Re: U+00BA and U+00AA (was: "Re: Public Review Issue Unicode Technical Report #25, "Unicode Support for Mathematics"")

From: Philippe Verdy (verdy_p@wanadoo.fr)
Date: Thu Jan 25 2007 - 19:25:49 CST

  • Next message: Asmus Freytag: "Re: ZWJ, ZWNJ and VS in Latin and other Greek-derived scripts"

    From: "António Martins-Tuválkin" <tuvalkin@gmail.com>
    > or "MªJº" for often female given name "Maria João"). This makes the
    > Unicode names (with "masculine" and "feminine" on them) incorrect.

    Fully agree.
    More appropriate names would be "LATIN ABBREVIATION SMALL LETTER A" and "...O" for what appears as composite letter-like symbols.

    I don't say there that they "are" small letter a or small letter o, but that they "include" these letters as part of their meaning and presentation form (other information included in these letter-like symbols is the abbreviation notation itself which should be a superscript, as indicated by the compatiblity equivalence, but can also include an additional hyphen under it).
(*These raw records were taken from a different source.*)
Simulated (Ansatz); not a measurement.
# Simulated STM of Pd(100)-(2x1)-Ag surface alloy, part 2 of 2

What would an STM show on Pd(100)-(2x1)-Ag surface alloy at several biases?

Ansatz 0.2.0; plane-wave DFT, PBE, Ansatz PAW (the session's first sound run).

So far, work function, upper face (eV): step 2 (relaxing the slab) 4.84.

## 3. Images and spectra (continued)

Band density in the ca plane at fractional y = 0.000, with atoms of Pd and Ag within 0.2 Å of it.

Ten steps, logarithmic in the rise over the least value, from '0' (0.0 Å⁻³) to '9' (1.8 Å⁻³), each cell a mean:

    But then there's the problem of coexistence of these symbols with the more general notation of abbreviations using normal letters with a regular superscripting. There are some usages where these abbreviations need to be consistantly underscored, or not underscored at all!

    The most obvious example is found in French with "n°<sup>s</sup>" or "N°<sup>s</sup>" (for "numéros") which MUST be distinct from the common French word "nos" or "Nos" (the possessive article, meaning "our" in plural form, and possibly capitalized)

    Same thing for the abbreviated plural of "f°(s)" = "folio(s)", or "r°(s)" = "recto(s)", or "v°s" = "verso(s)": how can we get consistant presentation of the plural mark?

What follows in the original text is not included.